OT to IT communication is the exchange of data or commands between operational technology and enterprise information systems. It creates a governance challenge because the two environments usually differ in uptime requirements, authentication maturity, patch cycles, and tolerance for security control latency.
Expanded Definition
OT to IT communication describes the controlled exchange of telemetry, events, commands, and orchestration signals between operational technology and enterprise IT systems. In NHI governance, the critical issue is not connectivity alone, but which non-human identities, credentials, and trust paths are allowed to bridge two environments with different risk models. Definitions vary across vendors, especially when the path includes historians, gateways, message brokers, or AI-enabled agents. NIST’s NIST Cybersecurity Framework 2.0 is useful here because it frames secure communication as a governance and risk outcome, not just a transport problem.
OT systems often prioritise deterministic uptime and safety, while IT systems prioritise identity, logging, and change velocity. That mismatch creates edge cases: a service account that is acceptable in a flat IT network can become an unsafe bridge if it can issue commands into a plant environment, a building system, or a remote control network. In practice, OT to IT communication should be treated as a policy boundary that requires explicit identity, protocol filtering, and reviewed authorization. The most common misapplication is treating every telemetry path as “read only,” which occurs when operators overlook bidirectional command channels hidden inside middleware, agents, or vendor maintenance workflows.
Examples and Use Cases
Implementing OT to IT communication rigorously often introduces latency, protocol translation, and change-control overhead, requiring organisations to weigh operational visibility against the cost of tighter governance.
- Production telemetry flows from a PLC or SCADA gateway into an analytics platform, where the sending identity must be scoped to data export only and not command issuance.

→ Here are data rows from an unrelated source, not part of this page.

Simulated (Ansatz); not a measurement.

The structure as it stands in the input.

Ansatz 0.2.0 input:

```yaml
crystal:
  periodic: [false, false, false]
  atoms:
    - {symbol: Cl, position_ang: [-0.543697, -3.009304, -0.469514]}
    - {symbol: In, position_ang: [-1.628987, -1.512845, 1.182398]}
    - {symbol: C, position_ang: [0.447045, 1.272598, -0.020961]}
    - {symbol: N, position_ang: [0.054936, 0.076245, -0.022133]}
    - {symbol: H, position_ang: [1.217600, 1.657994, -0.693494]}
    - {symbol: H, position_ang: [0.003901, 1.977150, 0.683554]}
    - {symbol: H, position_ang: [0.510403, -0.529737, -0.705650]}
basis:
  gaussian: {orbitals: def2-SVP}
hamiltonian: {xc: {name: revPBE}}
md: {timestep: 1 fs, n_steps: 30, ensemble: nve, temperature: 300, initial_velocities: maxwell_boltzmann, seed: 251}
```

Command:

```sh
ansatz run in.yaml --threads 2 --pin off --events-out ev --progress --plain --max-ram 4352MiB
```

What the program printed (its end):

- A maintenance platform pushes firmware or configuration updates from IT into OT, which demands stronger approval workflows, short-lived access, and tightly monitored NIST Cybersecurity Framework 2.0-aligned controls.
- A vendor remote support session crosses the boundary using a privileged service account, similar to patterns seen in the Schneider Electric credentials breach, where credential handling and access scope become decisive.
- An operations dashboard consumes OT events through an API gateway, and the gateway identity must be isolated from broader enterprise integrations to prevent lateral movement.
- An AI agent summarises plant status for business users, but the agent must not inherit command rights simply because it can read operational data.
These use cases differ in protocol, directionality, and blast radius, but all depend on clear identity boundaries and auditable authorization. The design pattern should be explicit, not assumed, because OT to IT communication often spans legacy systems that were never built with modern identity controls in mind. In incidents involving exposed maintenance paths, the weakness is frequently not the data stream itself but the over-privileged account behind it, a lesson reinforced by the Schneider Electric credentials breach.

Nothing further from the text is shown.